Noel Whelan argues in today's Irish Times that child benefit is the most socially regressive payment in our system and should not be given to "wealthy" households.
As a taxpayer with three children, I have a slight problem with Noel's viewpoint. It can be summarised very simply. Child benefit is worth over €500 per month to me, and is simply too large a sum, from the family budget, to just allow to disappear because of the way Noel characterises the people who receive child benefit and what they do with it.
Noel makes the common mistake of equating wealth with income. However, families with high incomes often (and in these times, increasingly) have high outgoings (eg. mortgages), and often are not wealthy, especially in the present situation of declining property values.
The second mistake is to divide the recipients of child benefit into four groups, starting with the most deserving, who queue outside the post office each week (to spend it immediately), and the least deserving, who leave it unclaimed for three months, and apparently don't need it because of that.

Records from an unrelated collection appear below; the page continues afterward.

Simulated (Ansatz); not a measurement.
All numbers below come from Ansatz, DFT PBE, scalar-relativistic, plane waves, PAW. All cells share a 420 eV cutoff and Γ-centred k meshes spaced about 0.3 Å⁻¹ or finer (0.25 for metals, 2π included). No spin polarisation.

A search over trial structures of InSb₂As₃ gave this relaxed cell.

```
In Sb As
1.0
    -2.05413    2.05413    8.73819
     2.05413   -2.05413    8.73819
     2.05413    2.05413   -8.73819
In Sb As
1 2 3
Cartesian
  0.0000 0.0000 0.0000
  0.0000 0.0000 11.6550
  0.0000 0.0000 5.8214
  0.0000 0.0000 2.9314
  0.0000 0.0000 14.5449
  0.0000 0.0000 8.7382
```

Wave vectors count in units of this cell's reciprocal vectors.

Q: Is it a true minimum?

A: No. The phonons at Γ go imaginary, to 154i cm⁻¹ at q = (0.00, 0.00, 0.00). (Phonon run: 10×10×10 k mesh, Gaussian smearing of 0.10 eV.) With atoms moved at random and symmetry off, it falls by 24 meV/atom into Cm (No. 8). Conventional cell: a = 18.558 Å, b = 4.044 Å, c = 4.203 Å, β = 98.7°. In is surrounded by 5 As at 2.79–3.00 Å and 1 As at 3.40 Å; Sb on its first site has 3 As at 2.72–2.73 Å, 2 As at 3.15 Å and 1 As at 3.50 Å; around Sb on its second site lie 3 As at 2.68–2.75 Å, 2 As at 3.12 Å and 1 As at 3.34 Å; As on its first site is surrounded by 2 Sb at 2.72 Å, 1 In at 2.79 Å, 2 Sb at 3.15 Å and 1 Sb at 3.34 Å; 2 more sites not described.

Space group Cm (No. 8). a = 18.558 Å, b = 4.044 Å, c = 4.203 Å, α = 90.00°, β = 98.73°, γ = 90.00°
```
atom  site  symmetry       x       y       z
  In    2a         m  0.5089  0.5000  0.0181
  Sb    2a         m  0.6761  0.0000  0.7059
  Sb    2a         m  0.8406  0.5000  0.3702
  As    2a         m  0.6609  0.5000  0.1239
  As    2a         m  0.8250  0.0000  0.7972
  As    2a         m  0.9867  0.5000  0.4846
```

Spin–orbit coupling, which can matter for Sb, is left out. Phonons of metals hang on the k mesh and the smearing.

This is wrong because Noel can't possibly know how families organise their finances. For example, it may make sense to leave child benefit accumulate, in order to pay large bills, such as car or house insurance premiums. It seems strange in any case to single out people, whose tendency is to save money rather than spend it immediately anyway.
Child benefit is certainly a generous payment, but it is justified because society has an interest in the raising of happy, well-adjusted children, who will eventually be net-contributors themselves (like their parents).